The official companion to ITV’s hotly anticipated new drama, The Victoria Letters delves into the private writings of the young Queen Victoria, painting a vivid picture of the personal life of one of England’s greatest monarchs.
From the producers of Poldark and Endeavour, ITV’s Victoria follows the early years of the young Queen’s reign, based closely on Victoria’s own letters and journals. Now explore this extensive collection in greater depth, and discover who Victoria really was behind her upright public persona.
At only 18 years old, Victoria ascended the throne as a rebellious teenager and gradually grew to become one of the most memorable, unshakeable and powerful women in history. The extensive writings she left behind document this personal journey and show how she triumphed over scandal and corruption. Written by Internationally bestselling author, historian of 12 books and Victoria historical consultant, Helen Rappaport, and including a foreword by Daisy Goodwin – acclaimed novelist and screenwriter of the series – The Victoria Letters details the history behind the show. Revealing Victoria’s own thoughts about the love interests, family dramas and court scandals during her early reign, it also delves into the running of the royal household, the upstairs-downstairs relationships, and what it was like to live in Victorian England.
Full of beautiful photography from the series and genuine imagery from the era, come behind the palace doors and discover the girl behind the Queen.

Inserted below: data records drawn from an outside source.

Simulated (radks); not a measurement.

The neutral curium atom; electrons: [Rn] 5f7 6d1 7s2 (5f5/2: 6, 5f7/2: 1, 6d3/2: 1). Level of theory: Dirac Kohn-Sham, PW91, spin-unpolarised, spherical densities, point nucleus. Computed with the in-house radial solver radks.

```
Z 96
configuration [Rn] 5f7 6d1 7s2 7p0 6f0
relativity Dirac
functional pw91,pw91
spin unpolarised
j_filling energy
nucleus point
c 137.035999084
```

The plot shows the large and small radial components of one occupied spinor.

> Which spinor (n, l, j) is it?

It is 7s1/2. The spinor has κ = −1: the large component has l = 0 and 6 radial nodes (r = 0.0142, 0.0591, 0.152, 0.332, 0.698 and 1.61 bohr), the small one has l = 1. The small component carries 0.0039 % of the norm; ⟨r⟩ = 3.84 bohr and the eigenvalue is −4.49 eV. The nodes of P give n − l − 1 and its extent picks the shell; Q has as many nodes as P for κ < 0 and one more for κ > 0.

The new ITV series Victoria has just concluded its first season and the second series is already filming. This accompanying book is a beautiful hardcover featuring a few of her letters from the early years, but also letters from other persons, such as her maternal grandmother Augusta of Reuss-Obersdorff, which was a really lovely addition. Besides the information on Victoria herself, the other roles in the series are also explained including the fictional ones. It has some great photos from behind the scenes.
However, if you’re looking for an in-depth look at Victoria’s letters (as the title suggests), this isn’t the book. It’s a lovely companion to the series, but don’t take it for a biography on Victoria’s early years.